0
$\begingroup$

I’m trying to optimise the diversity problem in the search engine result pages.

Imagine that for a search query, there’s N search results arranged in descending order of relevance. Each result belongs to a category. Those N results are sliced into pages of K results per page.

My objective is to have a high category diversity in the first pages and low category diversity in the last pages. But it should still keep a minimum diversity in the last pages, only 2 or 3 categories in the last pages is not good, in other words, if there’s too many results from a same category in the past pages, it’s not good.

I built a hardcoded algorithm like: find the minimum number of pages P to keep the average number of results from a same category per page smaller than or equal to X. Then fill the N-P first pages with only 1 result per category and fill the following pages with the average number of results from a same category per page.

I think there must be a better algorithm to rerank the results with a smooth diversity change from the first page to the last page and limit the maximum of results from a same category in any pages.

Thanks

1 Answers 1

0

Here are some thoughts.

Look at the literature on recommender systems, of which search engines are part. Diversity is a key aim for them (e.g. see Castells et al, Novelty and Diversity Metrics for Recommender Systems: Choice, Discovery and Relevance), often computed in an information theoretic fashion.

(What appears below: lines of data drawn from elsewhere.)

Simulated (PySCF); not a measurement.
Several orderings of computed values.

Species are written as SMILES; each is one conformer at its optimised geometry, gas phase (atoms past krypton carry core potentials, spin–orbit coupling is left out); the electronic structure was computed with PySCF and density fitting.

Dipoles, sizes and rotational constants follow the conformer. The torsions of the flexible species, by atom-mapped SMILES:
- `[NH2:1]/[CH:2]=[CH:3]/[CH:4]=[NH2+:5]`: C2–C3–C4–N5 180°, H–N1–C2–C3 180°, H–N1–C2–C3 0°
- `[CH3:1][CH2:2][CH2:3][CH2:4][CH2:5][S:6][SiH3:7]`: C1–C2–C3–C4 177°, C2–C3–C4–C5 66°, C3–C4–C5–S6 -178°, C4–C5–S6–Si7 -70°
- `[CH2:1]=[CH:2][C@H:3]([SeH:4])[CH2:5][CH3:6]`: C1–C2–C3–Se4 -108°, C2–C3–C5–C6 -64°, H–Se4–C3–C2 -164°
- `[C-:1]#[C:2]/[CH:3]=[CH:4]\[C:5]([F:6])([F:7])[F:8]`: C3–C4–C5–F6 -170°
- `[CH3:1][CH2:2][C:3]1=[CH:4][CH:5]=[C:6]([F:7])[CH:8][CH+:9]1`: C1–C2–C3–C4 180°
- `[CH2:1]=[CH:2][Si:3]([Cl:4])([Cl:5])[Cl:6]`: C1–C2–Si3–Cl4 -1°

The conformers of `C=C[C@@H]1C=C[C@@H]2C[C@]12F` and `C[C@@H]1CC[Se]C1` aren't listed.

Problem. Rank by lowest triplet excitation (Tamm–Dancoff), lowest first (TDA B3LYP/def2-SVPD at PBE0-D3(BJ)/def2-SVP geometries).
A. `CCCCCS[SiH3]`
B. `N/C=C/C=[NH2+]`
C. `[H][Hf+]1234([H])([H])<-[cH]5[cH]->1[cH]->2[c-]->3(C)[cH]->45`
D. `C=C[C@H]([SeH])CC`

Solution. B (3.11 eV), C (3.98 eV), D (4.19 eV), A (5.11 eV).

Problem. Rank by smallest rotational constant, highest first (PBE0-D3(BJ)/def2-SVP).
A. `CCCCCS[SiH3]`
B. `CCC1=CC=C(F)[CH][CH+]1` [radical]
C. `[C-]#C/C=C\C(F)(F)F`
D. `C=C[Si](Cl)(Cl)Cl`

One simple idea would be to use a weight function to choose which result to add to the page, and update the function each time a new result is chosen. For instance: $$ w_p(s)=\alpha \,R(s) + \beta(p)\sum_{s_i\in p} w(s_i,s) $$ where $p$ is the current page, $s$ is a current search result, $R$ is a relevance function, $\beta$ is a weight function for the current page (probably a decreasing function in your case), and $w$ is a weight function to try to increase diversity (e.g. $w(a,b)=1-I[a=b]$). Then the algorithm might be like:

for each page p:
   for i = 1 to K:
      Compute w_p(s) for each s
      Choose argmax_s w_p(s) to add to the page

or one could use the weights to generate probability distributions over the search results choices, and stochastically draw search results from this weighted distribution.